Innovation and Entrepreneurship in the Drinks Industry surveyed some 660 publicans to find that 41% had enhanced their food offering while 70% made use of social media for marketing purposes and 46% had developed an increased role for functions and special events.

The new report’s objective is to provide a profile, overview and summary of innovation and entrepreneurship in the Irish drinks industry.

At the time of going to press, according to the DIGI Chair and Chief Executive of Heineken Ireland Maggie Timoney, consumers “are prepared to pay a premium for quality. Irish breweries, distilleries and cider producers have responded in kind, experimenting with new product lines and new recipes. This has paid off”.

 

Eye to exports

The report points out that, “One major Irish off-licence operator lists 61 Irish IPA beers, 14 Irish lagers, 36 Irish pale ales and 65 Irish whiskeys in its product range.”

Some 72 production breweries employed 516 persons in 2017, “an average of 7.2 persons per brewery. Based on a survey of 46 microbreweries, 24% employed one to two persons, 22% employed three or four persons, 21% employed five or six persons, 15% of microbreweries employed seven to nine persons and 18% employed 10 or more persons. Only 5.9% of microbreweries employed 10 or more persons in 2015,” the report points out.

According to Bord Bia, 78% of production in 2016 was for the domestic market and 22% for export, with four breweries accounting for 69% of all exports.

The drinks industry is a long-established sector, with some companies and establishments existing for hundreds of years. As a result, the industry is often perceived to be a “traditional non-innovative sector” according to the report.

But the report’s author DCU Business School Economist Anthony Foley also highlights the wide geographical spread to the new drinks ventures with very few of them located in Dublin.

 

Import substitution

The report also highlights the growth in imported product over the years.

“Between 2003 and 2016 the imported share of domestic consumption has increased as follows:

 

*        from 15.7% to 35.0% in beer

*        from 43.8% to 64.3% in spirits

*        from 9.2% to 14.3% in cider

 

“In addition, the share of domestic alcohol consumption accounted for by wine, which is all imported, increased from 17.9% to 27.6%.”

While the difference between the import price of wine and its final consumer price represents the associated transport, wholesale and retail distribution activities, this also represents additional economic output for the Irish economy, points out the report

 

Export growth

On the outgoing side, exports of beverages in 2017 were €1.497 billion compared with €1.197 billion in 2013.

“Whiskey is the dominant beverage export with 34% of the total, followed by liqueurs with 21%, beer with 20% and cider 4%,” states the report.

The growing number of alcohol producers is recognised by the fact that between 2009 and 2017 the number of licences for brewers, distillers and cider manufacturers increased from 32 to 137.

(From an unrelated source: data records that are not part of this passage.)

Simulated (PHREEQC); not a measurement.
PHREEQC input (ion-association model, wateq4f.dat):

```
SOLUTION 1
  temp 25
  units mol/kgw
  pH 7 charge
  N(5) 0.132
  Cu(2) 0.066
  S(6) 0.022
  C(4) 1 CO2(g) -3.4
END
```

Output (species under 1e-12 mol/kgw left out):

“The number of brewing licences increased from 22 to 86. The number of distilling licences increased from seven to 33 and the number of cider manufacturing licences increased from three to 18,” states the report.

Bord Bia’s 2017 report concludes that production craft breweries accounted for 2.3% of the production market in 2016 and about 3% of domestic consumption.

“The 2012 share of production was 0.4% and was 0.6% of domestic production consumed in Ireland,” it stated.

The report also refers to the growing international appreciation of Single Pot Still Irish Whiskey, noting alongside it the resurgence in demand for gin and the growth in Irish gin producers with more than 30 Irish brands now on the market.

The Irish Spirits Association has stated that the gin-producing sector has a target to treble exports to 400,000 9-litre cases by 2022 and to develop a ‘Gin Trail’ similar to the Whiskey Trail, with the main target export markets being the UK, Spain, Germany, USA and Canada.

The CSO Annual Services Inquiry reports a total of 6,522 pub enterprises in 2015 with an average size of 6.2 persons employed including both full- and part-timers. This represents an entrepreneur stock of over 6,000 persons.